Second Sight Films today announced it has acquired the UK Home Video and VOD rights to two classic films written and directed by celebrated filmmaker George A Romero. Following a licensing deal with producer Richard P Rubinstein, CEO of New Amsterdam Entertainment, the UK distributor will be re-issuing the highly-acclaimed and much in-demand Dawn of the Dead and Martin.

Slated for release later this year, Second Sight plans to give the  legendary films the full Special Edition treatment that it is renowned for. Recent releases from the company in newly restored Limited-Edition Blu-ray Box Sets include cult classics When A Stranger Calls/When A Stranger Calls BackThe Changeling and Xtro. All featured stacks of bonus content and stunning packaging and have become real collector’s items.

Dawn of the Dead and Martin posters

Dawn of the Dead and Martin are set to arrive on Blu-ray complete with a host of brand-new special features. Further details on the company’s plans will be announced in the coming weeks via Second Sight Films’ social media channels.

Richard P Rubinstein, CEO of New Amsterdam Entertainment said: "I was pleased that we could reach an agreement with Second Sight in the UK for the Home reissue. Chris Holden and his team have a deep appreciation for the films as do I."

Chris Holden, Managing Director of Second Sight Films said: “We are very excited to have acquired Blu-ray and VOD rights to these George A Romero masterpieces for the UK and thank Richard P Rubinstein for the opportunity to represent such iconic and revered films. We are looking forward to producing the kind of special editions their cult status deserves.”

Dawn of the Dead, widely acknowledged to be one of the greatest horror films of all time,arrived ten years after the seminal Night of the Living Dead. It ushered in a new era of zombie films, showing the director once again ahead of the curve mixing biting political satire with state-of-the-art-gore for a genre defining masterpiece that packs as much of a punch today as it did 40 years ago.

With a zombie epidemic escalating, a small band of survivors seek refuge in that shrine to capitalism, the shopping mall. But the undead, still possessed by an instinctive desire to consume, have had the same idea… What follows is a nail-biting thrill-ride and fight to survive. Oh, and watch out for those helicopter blades! 

Martin saw the director doing for vampires what he did for zombies – putting a decidedly modern twist on centuries old folklore. Both disturbing and darkly humorous, it was Romero’s own personal favourite.

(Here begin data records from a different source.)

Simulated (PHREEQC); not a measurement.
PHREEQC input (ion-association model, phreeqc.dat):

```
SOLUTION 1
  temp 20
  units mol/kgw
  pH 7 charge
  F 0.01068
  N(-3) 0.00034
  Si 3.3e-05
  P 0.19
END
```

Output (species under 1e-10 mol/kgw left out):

Believing himself to be an 84-year-old vampire, a young man stalks his victims, sedates them and uses a razor blade rather than fangs to draw blood. But is he really a modern day Nosferatu, or just a very disturbed individual?

Dawn of the Dead and Martin

Well, that's the press release. Speaking personally, we'll be interested to see what Second Sight put together here. Arrow's 2010 (well, 2009 if you bought it from HMV) 3-disc DVD release of Dawn of the Dead had some excellent special features, including two commentaries licenced from Anchor Bay and a feature-length documentary on the film. Martin was also released on DVD by Arrow, first in 2006 in a weak 2-disc edition that sported a very good filmmakers' commentary but a particularly weak NTSC to PAL conversion transfer and a second disc that had a miserable 12-and-a-half minutes of video extras, a minute of audio and 17 undersized stills. The film was also in the wrong aspect ratio, cropped from 1.33:1 to 16:9 to fill that widescreen TV screen. In 2010 Arrow re-released the film on DVD featuring the same commentary as before and the same damned 16:9 standards-converted transfer, but this time also included a noticeably superior 1.33:1 framed version, a featurette on Romero and, intriguingly, the Italian cut of the film titled Wampyr, which features one of Goblin's less impressive scores and is also presented in a standards-converted 16:9 crop.

Where Second Sight have an instant potential advantage is that Arrow never got around to releasiung either of the films on Blu-ray, which leaves the way open for Second Sight to deliver well-featured HD versions of both films. Great, or at least it will be if they are able to source high quality restorations of both, something that Arrow deliver on a regular basis. A lot also hangs on what special features they are able to licence for both releases. There's no reason why they couldn't licence the Anchor Bay commentaries for Dawn of the Dead, but I'm not so sure about the documentary, which I think was comissioned by Arrow for its release. There are two filmmaker commentaries available for Martin, both of which feature Romero and a selection of his colleagues, the one on the Arrow DVD and an earlier one with Romero, Tom Savini and John Amplas that appeared on a now discontinued American Anchor Bay DVD, which also featured the best SD transfer of the film that I've seen. Anticipation is high. Watch this space.